I Went to the 405 to Watch O.J. Run
Published on Tue, Jul 21, 2020
By: Chuck Dapoz
With the arrival of the new Ford Bronco, I'm transported to a memory of unprecedented cultural significance: the most famous car chase in LA history.
On July 13, Ford Motor Company introduced the all-new 2021 Ford Bronco with the red carpet fanfare of a Hollywood premier. Twenty six years ago a Ford Bronco of a different era played a starring role in a Hollywood-worthy drama and perhaps the most-famous car chase in history.
June 17, 1994. I was working in my home office. The phone rang.
I answered. “Chuck Dapoz.”
The caller blurted, “Turn on your TV.”
It was my friend Jim Kubik.
“It doesn’t matter.”
I hung up, hurried to the living room and flicked on the tube.

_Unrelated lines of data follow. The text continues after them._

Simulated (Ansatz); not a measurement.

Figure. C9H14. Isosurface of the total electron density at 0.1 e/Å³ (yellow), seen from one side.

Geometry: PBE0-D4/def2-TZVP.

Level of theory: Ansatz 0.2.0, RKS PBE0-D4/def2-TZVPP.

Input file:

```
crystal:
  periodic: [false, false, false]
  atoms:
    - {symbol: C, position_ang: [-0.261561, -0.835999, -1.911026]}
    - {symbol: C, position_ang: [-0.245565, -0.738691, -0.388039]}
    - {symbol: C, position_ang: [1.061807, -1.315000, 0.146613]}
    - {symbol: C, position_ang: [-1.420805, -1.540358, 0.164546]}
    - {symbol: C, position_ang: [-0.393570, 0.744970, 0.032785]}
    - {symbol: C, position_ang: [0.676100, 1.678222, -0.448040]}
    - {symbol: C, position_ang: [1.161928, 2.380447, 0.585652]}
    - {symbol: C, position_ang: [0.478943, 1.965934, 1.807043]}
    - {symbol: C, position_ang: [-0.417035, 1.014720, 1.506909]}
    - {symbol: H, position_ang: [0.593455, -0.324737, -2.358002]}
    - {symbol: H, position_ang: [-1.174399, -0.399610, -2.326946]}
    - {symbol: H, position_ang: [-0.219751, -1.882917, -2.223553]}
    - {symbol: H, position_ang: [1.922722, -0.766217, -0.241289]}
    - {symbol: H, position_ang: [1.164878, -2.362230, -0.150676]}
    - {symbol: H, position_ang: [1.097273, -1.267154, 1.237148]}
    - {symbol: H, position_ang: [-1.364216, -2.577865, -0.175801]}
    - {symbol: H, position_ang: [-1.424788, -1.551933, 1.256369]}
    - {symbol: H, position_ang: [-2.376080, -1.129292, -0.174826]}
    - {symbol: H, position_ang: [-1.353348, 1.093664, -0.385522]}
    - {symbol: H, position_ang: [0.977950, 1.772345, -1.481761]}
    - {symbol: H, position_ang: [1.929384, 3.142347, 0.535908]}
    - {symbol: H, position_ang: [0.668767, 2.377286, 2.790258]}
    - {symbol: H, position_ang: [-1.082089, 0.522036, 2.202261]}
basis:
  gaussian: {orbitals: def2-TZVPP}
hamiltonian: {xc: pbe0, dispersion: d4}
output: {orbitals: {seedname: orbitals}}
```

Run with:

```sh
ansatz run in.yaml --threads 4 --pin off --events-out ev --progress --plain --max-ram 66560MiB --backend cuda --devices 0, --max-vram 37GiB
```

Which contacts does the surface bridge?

There on live TV was a white 1993 Ford Bronco, running on what was to become LA’s most-famous car chase.
Newscasters reported that football legend O.J. Simpson was in the Bronco, as helicopter shots showed it moving west on the 91.
Later we learned the driver was Simpson’s friend A.C. Cowlings. They played college football together at USC and then in the NFL with the Buffalo Bills.
Clicker in hand, I skipped from station to station, watching the chase in Spanish, Armenian, Persian, Cambodian and other languages.
Reporters explained Simpson was a fugitive, having failed to appear in court in downtown LA that morning on murder charges.
Unlike most televised car chases, the Bronco was moving slowly, under the freeway speed limit.
TV journalists were winging it. They talked non-stop but gave no news other than the location of the Bronco.
When the Bronco reached the 110, it headed south.
The TV voices suddenly got frantic, as though they had a flash of newsworthy info. Simpson was driving aimlessly! First NORTH on the 5! Then WEST on the 91! NOW SOUTH!
I’d driven that route many times. It wasn’t aimless.
Simpson lived in Brentwood. I figured he was going home. That meant driving north on the 405.
From the 91, you get to the 405 by hopping south on the 110 for a mile.
I lived in Westchester. The 405 was only a mile and a half away.
I figured, Why not go to the freeway to see in person what millions were watching on TV?
I drove to La Tijera where it goes over the 405, parked a block away and walked onto the La Tijera bridge.
People were already on the bridge. More kept coming. Hundreds started lining the freeway embankment. It was a party.
I stood on the bridge facing south, pressed against the guardrail. The Bronco would have to pass right under me.
Before long we could see the helicopters chasing the Bronco. There must have been a dozen. In the distance, they were specks. A swarm of lazy mosquitoes.
Suddenly the helicopters disappeared.
They couldn’t continue their route over the 405. That’s restricted airspace, the approach path for jets landing at LAX.
The helicopters quickly jogged toward the ocean so they could fly over the middle of the airport and avoid the flightpath of planes taking off and landing.
Traffic on the 405 thinned.
Having completed their jog over LAX, the helicopters suddenly reappeared over the freeway. We could make out they were helicopters, not flying specks. They were coming toward us. Shades of Apocalypse Now.
Then the white Bronco came into view, followed by a line of police cars in every lane.
In person, the sights, sounds and sensations were dramatically different from TV.
The whir of helicopter blades.
Flashing blues and reds of the police cars. On TV the flashing lights were washed out.
I assumed sirens would be wailing. Instead, the police cars ran silently.
As the Bronco passed, the crowd let out a cheer. TV viewers missed that.
The Juice on the run, in front of enthusiastic fans.
The next week the cover of a magazine – I forget which – featured a photo of the Bronco as it passed beneath the La Tijera bridge.
The front of the SUV was coming toward the camera. You could clearly see Cowlings behind the wheel. Above the Bronco, people were standing on the bridge looking north. I was out of the shot because I was on the south side.
The party over, I drove home and got back to work.
Ask people where they were as they watched the Bronco chase. They’ll tell you in detail where they were and who they were with.
In LA we often stumble on movie shoots.
That day thousands of us were part of a Hollywood drama, lining the 405 as extras on location – witnesses and participants in the story of O.J.’s run in the famous white Bronco.